Lime Switches From Linear to Broadband

Jan 29, 2007  •  Post A Comment

Lime thinks there’s more green to be made on-demand than as a traditional linear cable channel.

The healthy-living media company is launching a broadband channel and giving up the 7 million cable subscribers it got when it acquired the Wisdom channel in 2005. It will also continue to distribute its programming through cable video-on-demand services, podcasts, satellite and mobile.

“As we’ve grown the business, we recognize that more and more of the business is shifting to on-demand,” said C.J. Kettler, founder and CEO of Lime, majority owned by AOL founder Steve Case’s Revolution Living. “Clearly the cable operators’ focus has shifted to on-demand, the consumer focus has shifted to on-demand and as a result, we’re shifting our business model to on-demand as well.”

Lime has gained major advertisers, including Toyota, Silk soy milk, Garnier and Wild Oats Marketplace, which will be sponsors of broadband video content. It also signed key digital distribution deals with Yahoo and Joost.

Media companies are struggling to achieve a balance between traditional linear distribution channels and the new growing linear ones. It’s almost unprecedented for a network to give up cable carriage to embrace on-demand this way, but times are changing.

“For thinly distributed younger networks, particularly those that are independent of larger network groups, they will have an easier time pursuing on-demand-only initiatives,” said Will Richmond, president of research and consulting company Broadband Directions. “The costs of delivering a 24-hour linear channel, marketing it and getting carriage for it are very, very steep and these other new delivery methods are much lower cost, provide much more flexibility and also stay in synch with emerging customer behaviors much better.”

Mr. Richmond said he wouldn’t recommend that a well-distributed network switch to on-demand. One network that did was NBC Universal’s Trio after it was dropped by DirecTV in 2005. Elements of the network moved to broadband and a spokeswoman said to stay tuned to see what happens to the Trio brand.

Even the nation’s biggest cable operator, Comcast, which could put a channel in 20 million homes if it wanted, sees VOD as a good strategy for launching new networks. Its children’s network PBS Sprout is now also a linear channel, while Fear Net remains on VOD, broadband and mobile.

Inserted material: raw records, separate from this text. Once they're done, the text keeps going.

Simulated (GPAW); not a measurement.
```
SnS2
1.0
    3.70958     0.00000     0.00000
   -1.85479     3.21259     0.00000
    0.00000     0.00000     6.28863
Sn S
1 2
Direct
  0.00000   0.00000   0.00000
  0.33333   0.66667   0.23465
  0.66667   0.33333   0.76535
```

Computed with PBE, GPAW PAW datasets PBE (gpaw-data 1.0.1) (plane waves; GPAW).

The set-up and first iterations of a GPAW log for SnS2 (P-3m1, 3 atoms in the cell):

Ms. Kettler downplayed the significance of Lime’s linear cable carriage. Most cable channels get a big chunk of their revenue from subscriber fees, but Ms. Kettler said that new networks often agree to free carriage in their early years, which means Lime isn’t giving up much.

“Truth be told, if you’re a small linear channel with distribution of about 7 million homes, and if you’ve got 1.5 million uniques, you actually may be reaching more people on the Web,” she said. According to Comscore Media Metrix, Lime’s Web site grew from 500,000 unique visitors in June to 1.5 million in December.

Lime is counting on new online video deals to help boost its reach. Short-form versions of Lime programming will appear on Yahoo Health. A Lime channel on the new Joost will feature long- and short-form versions of its shows. Lime also has syndication deals with Google and AOL.

In the short term, that makes advertising Lime’s most important revenue stream. Ms. Kettler said that since the number of advertisers on the service grew 50 percent over the last three months of 2006 and that revenues increased five-fold. Major advertisers on the Web site include Target, Weight Watchers and Nestle.

Lime also generates revenue from content and Ms. Kettler sees subscription VOD as a “huge opportunity.”

From the beginning, Lime’s programming has been designed for multiple platforms. “All of our original content was created in what I like to describe as a pre-purposed format,” she said. Lime starts with 2- to 3-minute segments of a show, then builds to 5- to 10-minute segments, then strings those together to create a linear half-hour. “Our view is that this is what next-generation media looks like. It doesn’t look like half-hours cut down, it looks like 2 and 3 minutes built up.”